The defense has always been there, but it's the offense that has turned Virginia into the ACC's front-runner. Senior Joe Harris, who led the team with 16.3 points per game last season en route to being named all-ACC first team, no longer has to carry the team with his scoring. He's not even the leading scorer anymore.
That title belongs to Malcolm Brogdon, who is scoring 12.3 points per game. Harris is second, averaging 11.5 points per game. Justin Anderson, Anthony Gill and Akil Mitchell all hover around eight points per game and can break out on any given night.
The Cavs' balance has made it a lot harder for opponents to defend them. But Tony Bennett said it all started with Harris willingly sacrificing his individual numbers for the team. Last season, Harris took nearly 12 shots per game. This season, he's down to 8.6 shots per game.
"That's sometimes the loudest or biggest influence for your team," Tony Bennett said. "When it's actually happening with [Harris], that's why I think it's been different guys on different nights. The shots have been distributed equally."
After those early losses, Tony Bennett simplified things offensively and reiterated the need to get the ball inside. What he also hoped for, but did not depend on, was the maturation of freshman point guard London Perrantes.
In conference play, Perrantes ranks sixth in the league with 4.1 assists per game. He also ranks first in league play in assist-to-turnover ratio.
The conversations between father and son nowadays have less to do with lamenting Virginia's troubles. They're more about closing out the season strong. The Cavs have a chance to win their first ACC title since sharing it in 2007 with North Carolina.

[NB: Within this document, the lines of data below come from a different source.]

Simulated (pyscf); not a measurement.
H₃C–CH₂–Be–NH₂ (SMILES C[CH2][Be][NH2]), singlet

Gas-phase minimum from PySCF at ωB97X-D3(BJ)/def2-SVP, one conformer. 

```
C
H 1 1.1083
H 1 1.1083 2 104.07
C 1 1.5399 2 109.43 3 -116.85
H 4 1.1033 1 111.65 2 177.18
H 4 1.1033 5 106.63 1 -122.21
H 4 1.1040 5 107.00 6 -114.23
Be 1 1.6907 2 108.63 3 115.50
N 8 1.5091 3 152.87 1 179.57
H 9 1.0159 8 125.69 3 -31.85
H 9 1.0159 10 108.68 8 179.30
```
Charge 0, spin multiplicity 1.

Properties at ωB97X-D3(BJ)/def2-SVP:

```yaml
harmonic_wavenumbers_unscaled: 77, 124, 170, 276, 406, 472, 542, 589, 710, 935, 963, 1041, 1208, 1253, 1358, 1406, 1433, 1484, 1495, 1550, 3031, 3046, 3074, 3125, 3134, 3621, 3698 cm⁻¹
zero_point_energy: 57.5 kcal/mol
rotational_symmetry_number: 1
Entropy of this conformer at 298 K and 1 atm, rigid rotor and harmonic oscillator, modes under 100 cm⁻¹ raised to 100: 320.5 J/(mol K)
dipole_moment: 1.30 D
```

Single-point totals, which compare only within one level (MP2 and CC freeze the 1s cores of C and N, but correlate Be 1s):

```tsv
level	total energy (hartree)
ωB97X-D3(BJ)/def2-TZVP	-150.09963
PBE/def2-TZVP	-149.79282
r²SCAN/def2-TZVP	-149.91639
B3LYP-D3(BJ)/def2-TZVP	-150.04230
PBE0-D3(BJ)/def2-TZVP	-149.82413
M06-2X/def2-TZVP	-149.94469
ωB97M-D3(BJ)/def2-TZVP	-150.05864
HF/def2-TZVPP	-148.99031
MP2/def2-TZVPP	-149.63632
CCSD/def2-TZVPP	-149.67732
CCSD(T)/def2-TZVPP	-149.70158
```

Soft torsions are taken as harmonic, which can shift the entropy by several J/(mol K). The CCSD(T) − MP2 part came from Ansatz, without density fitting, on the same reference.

"It comes down to your quality," Tony Bennett said. "I'm not as worried about results, but what it looks like."
Dick Bennett will finally get a chance to see what it looks like firsthand. He said he plans on attending the ACC Tournament in Greensboro, N.C. But until then, he's content to not watch the hottest team in the league.
"I'm thrilled for them, I truly am," Dick Bennett said. "But it's not over. ... I just prefer to stay out of the picture and let him tell me about it."